Serena knows her performance this week will provide some answers.
“Physically I feel like I’m incredibly fit. I did hit a wall today in the second set,” said Williams, who left the court after the second set in accordance with the WTA’s heat rule. “I was so hot. That never happens. So I think physically I’m fit. Tennis is mental. You know, it’s all mental.”
The owner of a record 167 singles championships and 177 doubles titles, Navratilova knows staying power is much more than a state of mind and age can be an obstacle.
“I played doubles, finished almost 50 years old. I know that age definitely gets in the way,” Navratilova said. “It’s just a matter of how well you manage it.
“What you may lose speed-wise maybe you gain knowledge-wise, how to play points, how to manage your emotions and everything else. There’s different payoffs or different tradeoffs rather. It doesn’t get easier.
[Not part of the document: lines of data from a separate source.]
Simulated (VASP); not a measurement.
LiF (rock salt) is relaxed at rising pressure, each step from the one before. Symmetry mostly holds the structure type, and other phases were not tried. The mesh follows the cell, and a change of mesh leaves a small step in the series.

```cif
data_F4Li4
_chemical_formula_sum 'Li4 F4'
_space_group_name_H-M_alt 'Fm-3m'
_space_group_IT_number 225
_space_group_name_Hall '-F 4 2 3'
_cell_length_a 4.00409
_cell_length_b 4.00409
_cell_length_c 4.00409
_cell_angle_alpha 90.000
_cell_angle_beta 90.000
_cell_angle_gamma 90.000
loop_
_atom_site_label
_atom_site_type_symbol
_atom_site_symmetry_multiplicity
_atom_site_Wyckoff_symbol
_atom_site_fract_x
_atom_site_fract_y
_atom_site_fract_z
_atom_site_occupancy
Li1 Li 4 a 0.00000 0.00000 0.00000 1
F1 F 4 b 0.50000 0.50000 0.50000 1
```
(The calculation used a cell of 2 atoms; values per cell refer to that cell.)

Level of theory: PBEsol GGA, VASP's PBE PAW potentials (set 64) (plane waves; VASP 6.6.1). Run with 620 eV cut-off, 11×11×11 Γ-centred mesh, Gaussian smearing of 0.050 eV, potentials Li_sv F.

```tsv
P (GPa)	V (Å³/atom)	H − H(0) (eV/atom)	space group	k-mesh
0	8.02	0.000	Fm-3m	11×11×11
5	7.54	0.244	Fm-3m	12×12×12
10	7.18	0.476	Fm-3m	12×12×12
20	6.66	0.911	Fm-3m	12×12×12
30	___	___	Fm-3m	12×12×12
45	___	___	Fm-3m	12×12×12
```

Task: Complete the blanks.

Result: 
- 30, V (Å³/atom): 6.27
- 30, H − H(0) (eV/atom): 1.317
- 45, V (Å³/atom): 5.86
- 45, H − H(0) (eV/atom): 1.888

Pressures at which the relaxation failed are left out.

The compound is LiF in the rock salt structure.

“Yeah, time is not on these guys’ side, whether it’s Roger or Serena. Time is not a friend.”
Twenty-two years after her US Open debut, Williams, who has dropped four straight Grand Slam finals, believes she’s fit enough to conquer the ultimate foe.
“I’m ready. I’m excited,” Williams said. “Like I said, I’m actually super fit and I’m super ready. I feel like I’m ready for anything.”